Love, however, is certain.
Last week as I was leaving the house to come to work, I was stopped in my tracks by a large garden spider who had constructed her web right across my front steps. It was an architectural marvel, and I hated to break it, but I had to get to work. I removed her to the grassy common area, and broke the web away. Later I found one of the anchor threads on the knee of my pants. It was nearly impossible to remove, and when removed was surprisingly strong. This reminded me of Johnathan Edward’s sermon, “Sinners in the Hands of an Angry God.” He concludes with the image of God dangling the sinner over the pit of hell like a spider on the end of a thread. I wondered at that, because Edwards was a great student of the Word, and of spiders, spending hours studying both.

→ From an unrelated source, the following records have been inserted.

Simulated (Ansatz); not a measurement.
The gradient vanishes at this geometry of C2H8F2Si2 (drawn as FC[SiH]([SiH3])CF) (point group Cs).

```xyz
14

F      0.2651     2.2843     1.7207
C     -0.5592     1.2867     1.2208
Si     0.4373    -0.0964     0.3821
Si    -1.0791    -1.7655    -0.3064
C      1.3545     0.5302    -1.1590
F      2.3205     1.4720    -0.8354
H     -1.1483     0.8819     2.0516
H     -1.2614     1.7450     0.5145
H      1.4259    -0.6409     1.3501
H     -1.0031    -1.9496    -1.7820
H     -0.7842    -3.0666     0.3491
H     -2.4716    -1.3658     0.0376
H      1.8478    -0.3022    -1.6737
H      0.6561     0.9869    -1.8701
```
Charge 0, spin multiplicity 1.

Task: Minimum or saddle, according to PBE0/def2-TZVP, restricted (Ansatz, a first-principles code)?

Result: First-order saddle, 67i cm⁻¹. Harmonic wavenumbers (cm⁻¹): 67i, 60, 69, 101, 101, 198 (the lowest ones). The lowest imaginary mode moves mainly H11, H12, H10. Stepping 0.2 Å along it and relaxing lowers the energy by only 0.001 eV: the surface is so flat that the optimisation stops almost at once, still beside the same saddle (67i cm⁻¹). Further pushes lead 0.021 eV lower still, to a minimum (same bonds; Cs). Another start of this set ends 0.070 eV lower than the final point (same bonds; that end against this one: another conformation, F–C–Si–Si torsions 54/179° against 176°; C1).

Spider’s web line is not an example of weakness but of strength. God’s feeling for sinners isn’t gleeful and cruel (“What pleasure do I take in the death of the wicked rather than that he should repent and live” Ezekiel 18.23). Love is not fragile; it is the greatest of the three eternal things (I Corinthians 13.13). It is a thread strong, and robust. God’s love defies every challenge. It is the cord that can not be broken.
 
For I am convinced that neither death, nor life, nor angels, nor rulers, nor things present, nor things to come, nor powers, nor height, nor depth, nor any created thing shall be able to separate us from the Love of God, which is in Christ Jesus our Lord. Romans 8.38-39.